It is not always easy for a footballer to settle into new surroundings, particularly when they are moving to a country and culture that is alien to them. But as Sports Writer Steph Clark exclusively discovered, Newcastle United have helped make it easy for £10m man Papiss Cisse
WITH ten goals in his first nine games at Newcastle, Papiss Cisse is hardly short of confidence and inspiration.
So there is something quite ironic that there lying on a table in the new number nine's living room is a DVD of the film Goal, because the Senegal striker is already living in his very own fairytale.
The story of a talented footballer, who comes from nowhere to become a Newcastle United hero in the space of no time at all, bears some resemblance to the whirlwind start Cisse has enjoyed to his career on Tyneside.
The 26-year-old has been nothing short of a revelation since signing for £10m in January. His already impressive goalscoring record has quickly catapulted him from new boy to fans' favourite.

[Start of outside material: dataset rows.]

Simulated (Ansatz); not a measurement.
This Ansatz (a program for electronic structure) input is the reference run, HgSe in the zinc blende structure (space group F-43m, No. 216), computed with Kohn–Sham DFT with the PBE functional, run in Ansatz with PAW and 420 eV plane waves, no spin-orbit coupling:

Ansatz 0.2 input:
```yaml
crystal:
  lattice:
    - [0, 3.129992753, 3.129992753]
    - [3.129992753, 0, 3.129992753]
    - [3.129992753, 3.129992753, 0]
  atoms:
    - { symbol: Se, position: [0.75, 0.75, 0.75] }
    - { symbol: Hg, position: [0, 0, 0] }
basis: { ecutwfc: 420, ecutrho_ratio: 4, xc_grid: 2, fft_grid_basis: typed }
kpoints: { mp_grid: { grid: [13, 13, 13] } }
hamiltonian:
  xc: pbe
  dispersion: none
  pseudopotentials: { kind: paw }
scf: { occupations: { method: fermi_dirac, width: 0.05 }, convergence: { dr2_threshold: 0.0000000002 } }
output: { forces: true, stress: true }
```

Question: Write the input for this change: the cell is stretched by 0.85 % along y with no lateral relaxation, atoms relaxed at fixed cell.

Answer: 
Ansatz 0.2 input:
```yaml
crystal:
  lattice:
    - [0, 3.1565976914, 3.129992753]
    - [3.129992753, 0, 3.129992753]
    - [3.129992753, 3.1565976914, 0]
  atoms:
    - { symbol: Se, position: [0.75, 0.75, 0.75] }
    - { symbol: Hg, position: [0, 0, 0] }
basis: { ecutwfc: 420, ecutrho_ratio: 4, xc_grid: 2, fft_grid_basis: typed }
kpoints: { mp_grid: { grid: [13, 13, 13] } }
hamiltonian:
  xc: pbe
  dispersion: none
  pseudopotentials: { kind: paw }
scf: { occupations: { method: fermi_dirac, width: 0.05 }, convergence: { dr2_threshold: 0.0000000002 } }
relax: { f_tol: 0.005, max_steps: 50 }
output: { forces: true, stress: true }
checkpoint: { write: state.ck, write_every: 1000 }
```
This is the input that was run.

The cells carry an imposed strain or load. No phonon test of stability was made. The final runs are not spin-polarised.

His house, an appealing abode in the leafy suburbs of Newcastle, Cisse admits is far from finished and as he continues to furnish the place, there are some interesting items on show that have been collected during his career.
A canvas colour portrait of the striker celebrating during his Freiburg days is on show, while a trophy he received at the end of the 2010-11 season for being the Bundesliga's top scorer with 22 goals, is a reminder of his undeniable talent.
But while Cisse openly admits he is still settling in to life in the North-East, there is no inclination from the 26-year-old that the battle to adapt to his new surroundings is affecting him. Of course, his on-field impact has helped the transition seem all the more easy, but from spending time with the Senegal man, it's clear he is having no problems adjusting to Tyneside life.
Newly-formed organisation Elite Welfare Management (EWM) is working to ensure clubs are offering sufficient support to players moving, both domestically and from abroad.
Some employers are yet to recognise the importance of such support, but they only have to look at Newcastle to see what can happen.
It seems the careful attention Alan Pardew and his staff have paid to their new number nine is paying dividends, and Cisse's transition into English life has translated onto the pitch.
Suggestions have surfaced that the former Freiburg man is finding it hard to adjust, but Cisse reveals the extent to which Newcastle have gone to ensure he is happy.
"It's been great so far, it's mainly because I've had a lot of support from the coach and the club. They have done a lot to help me settle into life here and I'm thankful for that," he said.
"They have helped me adapt to life here and helped me settle in the city. They have guided and directed me to what is best and put some good people around me to help.
"It's very important clubs help players adapt to life in a new country. It can be difficult coming to a place you are unfamiliar with and with a language you don't speak and a culture you are not used to.
"There are a lot of things you never get used to no matter how long you live somewhere, so it is really important a club helps a player to settle, especially if they want them to do well at the club. It avoids any repercussions with my development on the pitch.
"There isn't always enough help in football. Some things a club can't really help with, but Newcastle have helped as much as they can and now it's down to me to repay them for that and prove why they spent a lot of money to bring me here from Germany."
Cisse is yet to bring his family to the North-East, but he is looking forward to the day they can watch him walk out at St James' Park.
Until then, the Dakar-born striker has some adopted family members to help him along.
The 26-year-old has already struck up a strong bond with fellow countryman Demba Ba and the 16-goal striker has played a big part in Cisse's settlement.
"The main thing I am missing is my family. I left them behind and I've had to live abroad by myself for a few years now, but that's what comes with my job and if I do well that will make them happy," he said.
"I have to adapt to this lifestyle, because I have a long way to go and I want to prove myself at Newcastle.
"It has helped having Demba here, especially at the African Cup of Nations, because he was telling me all about Newcastle and what it's like here. He told me all good things about Newcastle and everything he said has been right, about the club, the fans, everything. That's why I'm enjoying being here.
"It is sometimes difficult to communicate with the manager and the players, but I have Demba to help with that and I'm also taking English lessons."
It's the little things Newcastle have done to help Cisse settle for which he is most thankful. The club ensure he goes to English lessons at the city's university, and have held an African-theme day at their training base in Benton. The training ground's chef has even occasionally served up Senegalese dish Yassa.
Having an abundance of French-speaking players on Tyneside has been a help, but the support from the fans has also had an impact on Cisse, so much so that he paid one youngster a surprise visit after receiving a 'Welcome to Newcastle' card from him.
So what about the DVD? Cisse's Newcastle story might be in its opening chapters, but already the striker is well aware of the passion and emotion football evokes on Tyneside.
"I first watched it three or four years ago," he explained. "It's a good film and a good story. So when I came to Newcastle I thought I would watch it again."